Returning to Daytona for the Coke Zero 400, Johnson led 94 laps and held off Tony Stewart and Kevin Harvick on a green-white-checker finish to win his fourth race of the year. In winning the race, Johnson became the first driver since Bobby Allison in 1982 to sweep both Daytona races in a season.[63] This was a significant improvement in Johnson's runs on the restrictor plate tracks, as he had been crashed out of the running at both Daytona races in 2012, had an engine failure early while leading at Talladega in the spring and was part of a crash on the last lap in the fall. Also, he was one of only three drivers to sweep the top ten, the other two drivers being Ryan Newman and Dale Earnhardt, Jr.

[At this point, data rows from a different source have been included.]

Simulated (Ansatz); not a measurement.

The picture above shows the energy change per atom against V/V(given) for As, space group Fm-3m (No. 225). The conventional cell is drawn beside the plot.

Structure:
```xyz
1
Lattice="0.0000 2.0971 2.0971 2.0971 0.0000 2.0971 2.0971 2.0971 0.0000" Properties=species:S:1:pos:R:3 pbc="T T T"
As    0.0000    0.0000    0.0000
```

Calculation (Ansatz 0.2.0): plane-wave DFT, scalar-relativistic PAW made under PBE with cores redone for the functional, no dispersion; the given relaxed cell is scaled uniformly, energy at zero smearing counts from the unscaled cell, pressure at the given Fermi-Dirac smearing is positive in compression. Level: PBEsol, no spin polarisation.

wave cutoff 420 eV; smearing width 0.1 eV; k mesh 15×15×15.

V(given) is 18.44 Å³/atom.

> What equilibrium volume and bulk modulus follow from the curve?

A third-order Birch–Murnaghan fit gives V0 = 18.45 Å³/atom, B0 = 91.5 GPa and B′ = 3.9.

At New Hampshire for the Camping World RV Sales 301, Johnson qualified second, but failed post-qualifying inspection after his car was found to be too low, and started the race in 43rd,[64] the first time in his career he started dead last. In the race, Johnson passed seven cars in the first four laps and reached the Top 20 by lap 50, while reaching the top ten by lap 165; Johnson would finish sixth.[65] He almost won the pole position at Indianapolis but was bumped to second by Ryan Newman. Johnson led the most laps and almost won, but a slow final pit stop cost him the race to Newman. The following week at Pocono, Johnson won another pole position, setting another track qualifying record. He led 43 of the first 80 laps before he cut a right front tire that knocked a spark plug loose and affected the handling of the car. Johnson's pit crew worked hard to repair the car, fixing the plug on the last pit stop, and managing to salvage a 13th-place finish after racing near the back of the pack for most of the race.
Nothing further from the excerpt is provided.